Most RFCs are deeply technical — and they follow the “Yaakov rule” for intelligibility (if you didn’t write it, or you didn’t sit with one of the authors in a bar someplace to talk about it, you can’t understand it), there are a few here and there every network engineer should know. RFC 6250 is one of those. Titled “Evolution of the IP Model,” this RFC covers the baseline assumptions around IP networks when IP was designed, versus the real world of IP networks today.
Some of this RFC you’ll find to be common sense, other parts something you’ve not thought about before, and other parts — you’ll probably disagree with (where two are more agree on everything, one of them is redundant). Let’s highlight a few of the claims, the replies to those claims, and then some thoughts about those replies…

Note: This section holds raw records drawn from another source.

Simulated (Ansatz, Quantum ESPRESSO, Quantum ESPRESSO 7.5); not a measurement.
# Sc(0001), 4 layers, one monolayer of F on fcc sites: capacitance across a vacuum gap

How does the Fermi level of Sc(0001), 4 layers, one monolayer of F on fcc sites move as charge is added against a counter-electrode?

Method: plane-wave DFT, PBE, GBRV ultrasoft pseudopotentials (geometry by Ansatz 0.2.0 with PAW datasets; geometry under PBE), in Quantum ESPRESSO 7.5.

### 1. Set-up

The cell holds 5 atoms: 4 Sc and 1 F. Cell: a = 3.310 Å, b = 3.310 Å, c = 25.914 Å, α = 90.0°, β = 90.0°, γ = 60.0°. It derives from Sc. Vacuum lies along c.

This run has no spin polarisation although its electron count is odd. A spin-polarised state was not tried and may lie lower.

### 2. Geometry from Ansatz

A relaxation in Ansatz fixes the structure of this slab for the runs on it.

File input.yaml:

Links and Subnets — The authors spend just a short period of time discussing the difference between a “link” and a “subnet.” Readers mostly familiar with Ethernet might find the definitions they provide — a link is the area within which an IP packet can be forwarded without decrementing the TTL, a subnet is the set of hosts assigned addressed from within an IP subnet — a little confusing. The world used to be much messier in this regard, particularly in the area of nonboradcast mutli-access (NBMA) links. We don’t have as many of these today, so the difference doesn’t seem as crucial. You will still hit these in overlay networks from time to time, particularly in DMVPN and other technologies of this sort. What’s really useful here, though, is a reminder that in IPv6, links and subnets are not at all the same thing.
Claim: Error messages can be received in response to data packets — This is a huge deal in today’s networking world — not only across the Internet, but also across a local network. The idea that error messages can, and will, be received for any particular condition, from explicit notification to host unreachable, is just not something you can, or should count on. This has a major impact on application developers as well as network engineers troubleshooting a network. If you need error messages of any sort to be delivered, you’d better design the network to support them explicitly. By the way, one of the reasons these messages are difficult to deliver is because connectivity in the Internet is neither symmetric nor transitive any longer.
Claim: Multicast is supported within a link — We always seem to assume you can send a multicast across a single link; for instance, when troubleshooting it’s easy to ping 126.96.36.199 to see if EIGRP multicast packets are getting through. But a failed ping to a local multicast address doesn’t mean the link isn’t working correctly. This is, again, common in NBMA networks; you never can tell what the transport you’re working with actually looks like. Just because it says it’s an Ethernet interface doesn’t mean it is, in fact, an Ethernet interface.
Claim: Multicast/broadcast is less expensive than replicated unicast — We always assume that replicating multicast or broadcast across an Ethernet segment is cheaper than sending multiple unicast streams across the network, but this simply isn’t true. Particularly when you start dealing with layer 2 overlays on top of layer 3 networks being used as a data center fabric, all bets are off as to which method is cheaper to implement. A lot of it going to depend on the number of receivers, and the amount of the fabric being covered, as well as the intelligence of the control plane. But in general, the more sparse the receiver set, the more sense it’s going to make to have the transmitter bear the burden of replication by sending multiple unicast streams.
These examples give you a flavor of what’s in this RFC — solid, practical wisdom, for the most part, from engineers who have lived with IP for a number of years, and seen the protocol and the model surrounding the protocol through the large number of modifications made to it across those years.